While there is a steady stream of journal articles criticizing peer review, a recent publication, “Comparing published scientific journal articles to their pre-print versions”, has a number of major problems. It’s perhaps ironic that a paper finding no value in peer review is so flawed that its conclusions are untenable, yet its publication in a journal is itself an indictment of peer review.
The article’s premise: journal peer review is meant to improve manuscripts, thereby justifying the cost of APCs and subscriptions. The authors hypothesize that those improvements should lead to measurable changes in the article text. They obtained preprints from arXiv and bioRxiv and located their published equivalents, then used a suite of text divergence metrics to compare them.
There are three serious problems right away:
- That ‘more rigorous peer review = more text changes’ sounds plausible, but the authors don’t test this. It’s easy to imagine lots of exceptions (e.g. a very good paper). So, no matter what level of text differences they find, the authors can’t link those differences to the ‘value’ of journal peer review. This oversight fatally undermines their “journal peer review does nothing” conclusion.
- The authors assume that a posted preprint has never been through peer review. A significant fraction of preprints (particularly the later versions) may well have been reviewed and rejected by a journal, and then revised before being reposted to arXiv. Comparing these preprints with the published versions will greatly underestimate the effects of peer review on the text.
- Rejected articles often do not end up in print, so the authors cannot examine the other key value proposition of peer review, which is identifying and rejecting flawed articles. Moreover, being restricted to accepted articles biases the dataset towards articles that required fewer revisions during peer review.

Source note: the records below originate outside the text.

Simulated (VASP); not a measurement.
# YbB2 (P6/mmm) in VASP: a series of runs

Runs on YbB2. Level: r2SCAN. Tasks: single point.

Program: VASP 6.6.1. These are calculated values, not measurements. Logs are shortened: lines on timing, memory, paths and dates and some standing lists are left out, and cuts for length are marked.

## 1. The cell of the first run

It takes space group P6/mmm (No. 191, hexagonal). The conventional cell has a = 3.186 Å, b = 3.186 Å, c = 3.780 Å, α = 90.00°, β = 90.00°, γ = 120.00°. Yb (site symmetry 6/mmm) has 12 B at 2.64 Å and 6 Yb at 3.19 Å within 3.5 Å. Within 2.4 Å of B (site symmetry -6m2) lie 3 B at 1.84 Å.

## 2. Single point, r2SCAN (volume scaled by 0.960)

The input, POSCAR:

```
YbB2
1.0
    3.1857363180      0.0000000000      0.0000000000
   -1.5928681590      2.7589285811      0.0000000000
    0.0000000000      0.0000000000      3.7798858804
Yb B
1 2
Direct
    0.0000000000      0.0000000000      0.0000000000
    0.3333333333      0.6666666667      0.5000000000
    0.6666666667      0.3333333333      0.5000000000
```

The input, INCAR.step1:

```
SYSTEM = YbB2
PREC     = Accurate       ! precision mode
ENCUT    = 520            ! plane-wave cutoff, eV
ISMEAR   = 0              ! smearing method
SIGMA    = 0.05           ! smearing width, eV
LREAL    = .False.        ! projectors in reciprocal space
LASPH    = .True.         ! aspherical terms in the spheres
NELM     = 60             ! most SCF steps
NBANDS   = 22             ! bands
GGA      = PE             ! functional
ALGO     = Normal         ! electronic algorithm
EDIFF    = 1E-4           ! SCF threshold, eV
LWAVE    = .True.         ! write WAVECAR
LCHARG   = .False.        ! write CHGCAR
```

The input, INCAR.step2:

Their main analysis focuses on the arXiv corpus of articles, and here we also encounter a major problem with the paper. The authors find that the body text of preprints and published articles are (by their metrics) almost identical. Their Figure 5 is below, with the bars showing the number of articles within each metric value bin. (For example, just over 6000 articles had a length comparison score between 0.9 and 1.)
The authors conclude:
The dominance of bars on the left-hand side of Fig. 5 provides yet more evidence that pre-print articles of our corpus and their final published version do not exhibit many features that could distinguish them from each other, neither on the editorial nor on the semantic level. 95% of all analyzed body sections have a similarity score of 0.7 or higher in any of the applied similarity measures.
However, these data are based on a comparison of the last version posted to arXiv with the published article. It’s well known that authors often update their arXiv entries with the version that the journal reviewed and accepted for publication. Figure 6 suggests that this is precisely what is happening: most of the final versions were posted to arXiv less than 90 days before the article was published, and some even are posted after publication.
As a Scholarly Kitchen reader, you’ll be (painfully) aware that it’s rare to get an article submitted to a journal, peer reviewed, revised, resubmitted, re-reviewed, accepted, typeset, and published in under 90 days, or even 180.
Most of these final arXiv versions have therefore already been through peer review, and any observed text differences between them and the published article are due to trivial changes during copyediting and typesetting. The authors’ main analysis thus tells us nothing about the value of journal peer review.
Next, the authors move to the dataset they should be analyzing: the body text of the first version posted to arXiv compared to the published article. They still don’t take any steps to remove articles that have already been through peer review, by, for example, excluding those that were posted less than 180 days before the published article came out, or those that thank reviewers.
Although the figures are in this part are very hard to understand (Figure 9 shows the % difference between Figure 5 and the equivalent, unavailable, bar chart for the first arXiv version), it seems there were more text differences between preprints and published articles in this comparison. Nonetheless, as noted above, we have no benchmark for the level of text difference expected for an article that has had a thorough peer review process versus one that has not, so it’s still impossible make any connection between the text changes seen here and the value of the peer review process.
Lastly, the authors repeat their analyses for articles from bioRxiv. Since bioRxiv prevents authors from uploading accepted versions, differences between the preprint version and the published version should more reliably represent the effects of peer review (even though they are still analyzing the last preprint version). The authors do not attempt to identify preprints that have already been through peer review, either at the publishing journal or another that reviewed the article and then rejected it. As noted above, this biases the study towards finding a weaker effect of peer review.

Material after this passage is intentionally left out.